Intro
Hi every one ! This is my first post on dev.to so a new experience for me!
I’m actually working on a Minecraft clone for my engine dev portfolio, and I’ve decided to share with you the steps of my journey 😁
This post is intended for people who have a basic understanding of 3D rendering. If that’s not the case, I highly recommend you take a look at this website, which is an absolute reference!
For your information, I am working on Fedora Linux 44, with a RTX 3060Ti, 32GB of DDR4 3600MHz and a Ryzen 7 5700X.
Well, let’s dive into !
1. Storing blocks
Before we begin, I would first like to explain how my blocks are stored in memory.
Each block has several properties, such as its name (in a string), its UVs (top, down and side for example), if it is transparent, affected by gravity, etc.
If we store these informations in each block of the map, you will just destroy your RAM (~256 bytes with the previous informations, multiply by the number of blocks in the map…).
The solution is simple. Instead of storing definitions, we will store types:
enum class BlockType : uint8_t {
AIR,
GRASS,
DIRT,
STONE,
};
And in the Chunk class:
class Chunk {
public:
Chunk();
// Methods
private:
std::array<BlockType, CHUNK_WIDTH * CHUNK_WIDTH * CHUNK_HEIGHT> m_blocks;
};
We are therefore going from several bytes per block to just one.

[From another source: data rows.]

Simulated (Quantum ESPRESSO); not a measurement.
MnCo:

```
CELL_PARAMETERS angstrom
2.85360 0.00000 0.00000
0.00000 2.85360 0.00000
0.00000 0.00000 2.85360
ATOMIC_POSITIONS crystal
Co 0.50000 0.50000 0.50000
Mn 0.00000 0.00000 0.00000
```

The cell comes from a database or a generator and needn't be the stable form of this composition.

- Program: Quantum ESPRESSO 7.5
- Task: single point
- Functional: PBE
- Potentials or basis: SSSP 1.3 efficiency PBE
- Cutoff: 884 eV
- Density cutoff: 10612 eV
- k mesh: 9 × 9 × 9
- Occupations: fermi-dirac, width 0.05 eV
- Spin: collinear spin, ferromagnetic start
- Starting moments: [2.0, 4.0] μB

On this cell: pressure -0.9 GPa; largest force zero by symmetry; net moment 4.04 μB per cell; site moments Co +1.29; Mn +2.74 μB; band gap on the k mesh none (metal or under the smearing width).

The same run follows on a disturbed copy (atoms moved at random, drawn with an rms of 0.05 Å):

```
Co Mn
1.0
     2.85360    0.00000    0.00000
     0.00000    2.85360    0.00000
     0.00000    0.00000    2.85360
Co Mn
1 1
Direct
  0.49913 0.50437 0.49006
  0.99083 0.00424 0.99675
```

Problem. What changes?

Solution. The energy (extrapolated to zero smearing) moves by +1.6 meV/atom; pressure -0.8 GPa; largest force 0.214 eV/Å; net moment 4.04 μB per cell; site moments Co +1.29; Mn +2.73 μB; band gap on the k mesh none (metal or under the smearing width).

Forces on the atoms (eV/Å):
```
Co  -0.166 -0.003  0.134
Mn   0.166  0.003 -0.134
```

If we need a block property, we can build a Registry, where we will be able to register a definition for each type:
struct BlockDef {
std::string name;
UVRegion top;
UVRegion side;
UVRegion bottom;
bool transparent;
};
class BlockRegistry {
public:
void registerBlock(BlockType type, const BlockDef& def);
const BlockDef& get(BlockType type) const;
private:
std::unordered_map<BlockType, BlockDef> m_blocks;
};
Note: While a std::unordered_map is convenient, we’ll see in the next post that it can become a major bottleneck during meshing, and why a simple array is often better.
Then:
m_registry.registerBlock(BlockType::GRASS,
{
.name = "grass",
.top = m_atlas.region("grass_block_top"),
.side = m_atlas.region("grass_block_side"),
.bottom = m_atlas.region("dirt"),
.transparent = false,
});
Now that we know how to store our thousands of blocks without destroying our memory, we can start to work on the meshing!
2. The “stupid” meshing
At first glance, a voxel-type engine is simple, it’s just blocks…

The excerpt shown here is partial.